WOW! I had such mixed reactions to the first half of this book. I'm so glad I didn't give up; in fact, I read second half of book in one day, just couldn't put it down.
Lo Blacklock is a travel writer who is handed an opportunity of a lifetime to sail on an exclusive luxury yacht for its press cruise. She's one Hot Mess tho, her personal life in shambles as she deals with being burgled (traumatized and injured), her alcoholism, her anxiety and claustrophobia. Geez! Despite my not caring for her as a person, she narrates a hell of a story!
No spoilers here, you'll have to read the book. And while there were a few scenes where I just shook my head and thought, "Poor choices." it all seems to work.
This is my first Ruth Ware book and I've become an avid fan.
The main character in this book is so awful I couldn't even bother finishing the book. I had been looking forward to it as I had really enjoyed the author's previous novel, "In a Dark, Dark Wood". But, despite feeling any sympathy for her because of an incident that starts out the story I found her annoying, childish and immature. I had the exact same reaction with "Girl On a Train" and couldn't finish that one either. Maybe if a reader enjoyed (or suffered through) that one they will make it through this book.
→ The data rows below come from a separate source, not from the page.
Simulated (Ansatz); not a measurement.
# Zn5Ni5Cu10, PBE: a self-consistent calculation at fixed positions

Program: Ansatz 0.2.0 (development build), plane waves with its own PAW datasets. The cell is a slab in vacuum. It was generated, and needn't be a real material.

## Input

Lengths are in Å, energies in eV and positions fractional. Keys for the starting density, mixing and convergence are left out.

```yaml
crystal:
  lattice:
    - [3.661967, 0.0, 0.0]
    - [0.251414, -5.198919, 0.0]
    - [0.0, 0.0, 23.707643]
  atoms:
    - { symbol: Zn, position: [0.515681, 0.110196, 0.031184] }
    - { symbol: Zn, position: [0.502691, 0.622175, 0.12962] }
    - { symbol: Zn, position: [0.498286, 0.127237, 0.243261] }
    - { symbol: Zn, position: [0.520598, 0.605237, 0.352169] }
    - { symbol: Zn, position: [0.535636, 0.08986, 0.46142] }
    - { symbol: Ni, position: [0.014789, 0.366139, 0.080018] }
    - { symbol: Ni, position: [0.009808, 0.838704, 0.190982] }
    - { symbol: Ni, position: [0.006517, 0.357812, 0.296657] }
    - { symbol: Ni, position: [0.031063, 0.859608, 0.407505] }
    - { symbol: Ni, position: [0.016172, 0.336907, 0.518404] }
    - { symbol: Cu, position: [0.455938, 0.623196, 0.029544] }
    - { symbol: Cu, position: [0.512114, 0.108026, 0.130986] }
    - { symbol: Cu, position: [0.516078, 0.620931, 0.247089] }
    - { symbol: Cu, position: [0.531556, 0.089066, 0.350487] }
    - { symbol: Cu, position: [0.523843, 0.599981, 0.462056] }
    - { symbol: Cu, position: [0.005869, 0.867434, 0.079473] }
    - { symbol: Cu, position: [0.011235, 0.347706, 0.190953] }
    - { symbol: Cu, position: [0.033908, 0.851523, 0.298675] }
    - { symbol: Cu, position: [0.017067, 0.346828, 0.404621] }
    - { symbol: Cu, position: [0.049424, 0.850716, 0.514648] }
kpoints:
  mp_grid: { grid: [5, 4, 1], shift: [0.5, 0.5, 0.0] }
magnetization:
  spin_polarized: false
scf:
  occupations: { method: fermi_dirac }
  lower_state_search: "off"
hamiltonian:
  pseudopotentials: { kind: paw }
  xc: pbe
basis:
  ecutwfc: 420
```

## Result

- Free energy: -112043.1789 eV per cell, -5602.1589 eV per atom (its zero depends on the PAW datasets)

I don't know if the author fleshed out any of the other characters in the book but to the point I managed to get through it seemed they were equally irritating.
It was a suspenseful page-turner. I enjoyed it. Thanks
A real page turner that has you guessing all the way through.
I really liked reading this book. Held my attention from beginning to end. A must read. I only rated it with 4 stars because I reserve 5 stars for the books I want to read a second time.